Boeing 777 200LR. Qatar Airways uses its long-haul, twin-engined jets for the almighty flight from Auckland to Doha, and after refuelling, the return journey. It really is a stretch — until flights from Singapore to New York start later this year — the long-range journey with Qatar to the Middle East will remain the world’s longest flight.
I was travelling to Iran for a tour with NZ Travel and Tour — for more on them, check out travelandtour.co.nz.
The experience: My seat on QR 921 is 35D. It is as far back in the aircraft as it it possible to go. Behind me is a bulkhead, and behind that the galley and loos. The economy section has a three-three-three configuration but in my row it is two-three-two to allow access to and from the rear of the aircraft. It means there is a little bit more room to stretch, even if the foot traffic might be busier. Even better, the seat beside me is empty on a chokka flight. We take off close to schedule at 2.25 on a Saturday afternoon.
At 4pm, the first meal is served. My choice — red cabbage and apple coleslaw, braised beef with carrots and potato gratin — is perfectly adequate. I like the little touch of a Whittaker’s dairy milk segment for afters. From the wine list I go for a French red, which
completes the circle. The cabin staff are friendly and accommodating as requests from those around me come thick and fast.
Qatar is proud of its inflight entertainment system, but I opt for episodes of Occupied, the Netflix drama about a Russian takeover of Norway. I have all of season two on my tablet, so I settle in, glancing occasionally at the onscreen flight tracker as the miles tick by — Coober Pedy, Uluru, Alice Springs.
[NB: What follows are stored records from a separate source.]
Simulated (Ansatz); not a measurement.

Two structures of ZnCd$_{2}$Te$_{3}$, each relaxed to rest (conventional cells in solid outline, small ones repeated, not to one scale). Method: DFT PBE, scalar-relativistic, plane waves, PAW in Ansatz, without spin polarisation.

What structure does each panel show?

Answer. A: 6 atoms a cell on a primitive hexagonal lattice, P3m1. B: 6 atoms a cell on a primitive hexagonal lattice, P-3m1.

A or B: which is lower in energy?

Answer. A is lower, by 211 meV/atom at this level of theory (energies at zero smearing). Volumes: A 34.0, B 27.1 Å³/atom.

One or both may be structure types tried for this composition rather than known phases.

Snacks arrive in the form of tasty Greek olives. I had a beer and watched Moscow move on Oslo. Somewhere beyond Broome, and 10km above the Indian Ocean, I doze off. The seat is forgiving, and my mask shuts out shafts of light.
At some point time seems to twist about. I have brunch — or was it breakfast — of yoghurt and fruit, sausages, omelette and coffee. It does the trick. We fly on, and on. It seems dark for an age. We are flying backwards in time.
Just after 10pm the captain comes on to say the end is in sight. The big plane banks and descends to Doha’s Hamad International Airport.